My SpamBayes set-up notes

by Uche Ogbuji

SpamBayes was already installed (to /usr/bin as it happens, but location doesn't matter as long as sbfilter.py etc. are in the path). My first step was to set up two mail folders: "Junk" and "MaybeSpam" using my mail user agent (Evolution 2.0.2). If your MUA already has some junk controls, such as Evolution 2.x, Thunderbird or Apple Mail, you may have special, local Junk folders. You probably still want to create actual IMAP folders on the server side (though see below for a note on a clash problem in Evolution).

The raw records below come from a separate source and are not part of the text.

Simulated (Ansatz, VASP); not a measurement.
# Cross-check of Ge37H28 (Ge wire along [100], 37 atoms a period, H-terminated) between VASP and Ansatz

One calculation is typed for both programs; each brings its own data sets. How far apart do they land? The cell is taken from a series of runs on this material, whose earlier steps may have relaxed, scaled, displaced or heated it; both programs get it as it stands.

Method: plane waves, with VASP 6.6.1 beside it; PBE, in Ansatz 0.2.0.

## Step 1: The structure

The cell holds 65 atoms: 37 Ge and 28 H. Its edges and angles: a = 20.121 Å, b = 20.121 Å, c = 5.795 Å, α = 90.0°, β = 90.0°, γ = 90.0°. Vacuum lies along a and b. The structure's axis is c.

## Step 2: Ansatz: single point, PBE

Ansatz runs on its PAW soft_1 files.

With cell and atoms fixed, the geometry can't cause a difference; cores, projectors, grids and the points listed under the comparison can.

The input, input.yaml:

I created a local SpamBayes config dir:



mkdir $HOME/.spambayes


I set up a config file by pasting the following into
$HOME/.spambayes/spambayesrc:



[Storage]
persistent_use_database = True
persistent_storage_file = ~/.spambayes/hammiedb


I added a variable to my environment as follows (on the command line and in my bash profile file):



export BAYESCUSTOMIZE=$HOME/.spambayes/spambayesrc


The next step was to train SpamBayes, first creating the database:



sb_filter.py -n


You should see "Created new database in /home/uogbuji/.spambayes/hammiedb" or such. If you have existing good and spam mail folders, you can kick start things by training on those folders:



sb_mboxtrain.py -d $HOME/.spambayes/hammiedb  -g
$MAILDIR/GoodMailFolder1 g $MAILDIR/GoodMailFolder2 -s $MAILDIR/Junk


Use the -s flag to specify folders with only spam and -g for
folders with only good mail ("ham"). You can have multiple instances of each flag.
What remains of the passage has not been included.